It’s been a long haul, my friends, and while there may be a visible light or two, we are still in the tunnel. So, what keeps us going when weariness, wariness and impatience are present? Agency. Agency is the art of picking yourself up when you feel kicked down. It is the ability to move forward when life feels like it has moved backward. It entails tuning into what’s bothering you, providing yourself with encouragement and taking action. It requires that you honor your emotions without getting stuck in them. Agency comes from a grounded, parental voice within that reminds you of your value and your ability to make a difference.
Three Steps to Recruiting Agency
1. Define a Problem You Want to Address
This step may be the easiest as our negativity bias has us more aware of what is wrong with our lives than what is right with them. Don’t make this overly complicated or get mired in the details of a situation. Simply list the things you want to make better in your life. Be careful not to dismiss any problems you think are too big or too small.

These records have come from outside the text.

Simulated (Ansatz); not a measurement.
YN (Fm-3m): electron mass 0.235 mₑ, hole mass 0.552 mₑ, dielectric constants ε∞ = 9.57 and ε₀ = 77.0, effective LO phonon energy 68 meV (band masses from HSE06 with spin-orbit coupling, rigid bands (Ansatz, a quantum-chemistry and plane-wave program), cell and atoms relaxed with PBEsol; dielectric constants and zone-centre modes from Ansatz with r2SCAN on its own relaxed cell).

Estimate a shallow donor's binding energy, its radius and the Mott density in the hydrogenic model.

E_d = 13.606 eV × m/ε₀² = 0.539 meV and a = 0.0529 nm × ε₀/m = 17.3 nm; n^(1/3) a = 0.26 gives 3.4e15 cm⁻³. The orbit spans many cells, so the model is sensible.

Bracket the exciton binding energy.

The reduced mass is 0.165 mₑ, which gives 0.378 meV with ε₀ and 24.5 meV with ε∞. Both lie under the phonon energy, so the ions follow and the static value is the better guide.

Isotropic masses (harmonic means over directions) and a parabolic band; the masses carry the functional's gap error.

Take them seriously and take yourself seriously. For example, systemic racism may be a problem that makes you sad, a problem you wish you could impact. Instead of getting lost in the sadness, allowing yourself to feel flattened by the depth of it, put it on the list. Other possible situations that beg attention may be your financial situation, emotional distance in your romantic relationship or better physical fitness. List the problems without judgment so that, later, you can pick where to start.
2. Improve Your Self-Talk
We all talk to ourselves. Some of us are more aware of our internal dialogues than others and some of us are more critical of ourselves than others. Research has shown the way in which you talk to yourself is crucial to your well-being, including your motivation to do something about a problem. If you’ve found yourself repeatedly telling yourself things like, “You’ll never find a good-paying job,” or “You’ve done nothing with all this time alone,” you won’t feel inspired to get off the couch and make positive change in your life.
If, however, you speak to yourself with compassion and encouragement (and when I say compassion, I don’t mean condoning complacency), you will be more likely to apply for that job, study for that exam or volunteer for that organization. Here is an example: Judy is lonely and depressed and worries about climate change. She’s unhappy with herself and the world. So, she decides to improve her relationship to herself by speaking to herself supportively. “It’s been a rough year, Judy, but you deserve better care. Let’s start by walking around the block every day to get you exercise and fresh air. You can do it, even if you feel tired.”
Another technique Judy can use to talk to herself is “self-distancing” or talking about herself. “If Judy spends one hour a week volunteering for that tree-planting organization, she will help reduce the effects of climate change. Judy can make a difference.” Just changing how we talk to ourselves from a critical or cynical voice to a hopeful and encouraging one or from first-person language to third-person language can help us recruit agency.
3. Take Action, One Thing At A Time
In order to follow through on the behaviors that can positively impact a situation, it is vital that you learn self-discipline. Taking action works best when you are consistent. Set reminders in your phone. Time block your schedule for exercise, talking with friends, looking for a job or whatever you decided to affect.
Try not to get into a debate or discussion in your mind about whether or not it’s worth it to follow through on the action, just respond to the reminder bell or time block in a matter-of-fact manner. The phone dings to remind you to work on your resume for ten minutes, bring yourself to the task. Taking action is not about kicking yourself or threatening yourself—that creates stress in the mind and body. Instead, it is about putting an arm around yourself and guiding yourself to the task you set out to do.
When the action is repeated (for example, daily ten-minute meditations to tackle stress), it is more likely to become habit and, therefore, affect permanent change. But please don’t take on too much. One thing at a time will feel less overwhelming and more doable.
How to Affect Change Through Agency: Conclusion
I know we are all tired. We’ve had to navigate perpetually scary and painful circumstances this past year. Some of us had to find stamina when the previous three years had already been challenging. As humans, we have the capacity to be more resilient than we realize. Agency is key to developing resilience. But if you threaten yourself with pessimism and doubt your ability to make change, you’re likely to fall into complacency. Now is the time to offer yourself compassion, pick yourself up with encouragement and take action to improve your life.
Hanson, Rick and Hanson, Forrest. (2018). Resilient: How To Grow An Unshakable Core of Calm, Strength, and Happiness. New York: Harmony Books.
Kross, E., Bruehlman-Senecal, E., Park, J., Burson, A., Dougherty, A., Shablack, H., Bremner, R., Moser, J., & Ayduk, O. (2014). Self-talk as a regulatory mechanism: How you do it matters. Journal of Personality and Social Psychology, 106(2), 304–324.